The Australian Taxation Office has for the first time released the names of large private companies that paid no corporate tax during a financial year, as part of a strategy to increase transparency and trust in the tax system.
The report, which examines Australian private companies with total income of $200 million or more, shows 30% did not pay any corporate tax in 2014.
Of those private companies, 12% were exempt from handing over cash to the ATO because they incurred an accounting loss for the current year.
Others did not pay tax because they utilised prior year losses or franking credits, while some companies on the list have related entities that did pay tax.
Some of the companies are also entitled to offsets, such as those associated with the Research and Development Tax Incentive.
Here are some of the private companies that paid no company tax for the 2013-14 financial year:
- Pratt Consolidated Holdings, which reported a total income of $2.58 billion and a taxable income of $87.84 million
- Australia’s largest winemaker, Accolade Wines, which had a total income of $400 million
- Cinema company Hoyts, which posted revenue of $417 million according to the ATO data
- Food giant Bartter, owned by the Baiada family, also paid no tax. It had a taxable income of $1.47 billion in 2013-14.
- McDonald’s Asia Pacific Consortium, which had $478 million in revenue during the same period.
Hancock Prospecting paid the most tax of any private company
Gina Rinehart’s Hancock Prospecting, meanwhile, paid $466 million in company tax – far more than any other private company during the 2013-14 period.
Harry Triguboff’s company, Meriton Properties, meanwhile, recorded a total income of $1.19 billion for the same period and paid $75.92 million in company tax.

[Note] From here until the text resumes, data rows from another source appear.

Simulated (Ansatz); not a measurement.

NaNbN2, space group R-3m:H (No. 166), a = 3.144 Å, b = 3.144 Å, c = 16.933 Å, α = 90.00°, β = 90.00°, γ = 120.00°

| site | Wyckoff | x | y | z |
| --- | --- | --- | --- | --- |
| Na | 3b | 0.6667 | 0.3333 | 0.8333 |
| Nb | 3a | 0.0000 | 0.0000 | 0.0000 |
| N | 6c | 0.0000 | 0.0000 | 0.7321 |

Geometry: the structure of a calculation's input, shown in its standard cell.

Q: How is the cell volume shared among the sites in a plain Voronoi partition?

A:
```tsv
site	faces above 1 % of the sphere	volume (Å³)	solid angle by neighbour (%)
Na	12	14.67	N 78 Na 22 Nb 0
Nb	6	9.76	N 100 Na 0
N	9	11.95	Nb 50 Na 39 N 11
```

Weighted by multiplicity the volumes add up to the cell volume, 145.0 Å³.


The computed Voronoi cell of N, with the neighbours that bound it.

Tax commissioner Chris Jordan said in a statement paying no tax does not necessarily mean a company is avoiding its tax obligations.
“At the ATO, we risk assess 100% of the privately owned and wealthy group population to ensure companies comply with their tax obligations,” Jordan said.
“A key characteristic of private groups is that they are part of complex group structures. The ATO takes a whole-of-group view when assessing tax owed.
“While most do the right thing, we closely investigate any companies with unusual financial or taxation numbers.”
More transparency a good thing for small business
Peter Strong, chief executive of the Council of Small Business of Australia, told SmartCompany he welcomes the push for transparency when it comes to which companies are paying tax in Australia.
“The tax system is so important,” Strong says.
“It’s got to be transparent. It’s got to be out there and people have to know what’s going on. If you’re a small business and you’re doing the wrong thing, they hunt you down. And when a small business does the wrong thing, it’s not going to dodge millions of dollars.”
Strong says he hopes the ATO data will continue to provoke a conversation about big business and tax.
“It takes time [to crack down on big business],” Strong says.
“With small business it’s normally pretty quick, you either put your hands up or they find you innocent. Whereas big business they have lots of solicitors and that sort of thing. So I understand it takes time – just as long as they [the ATO] don’t give up.”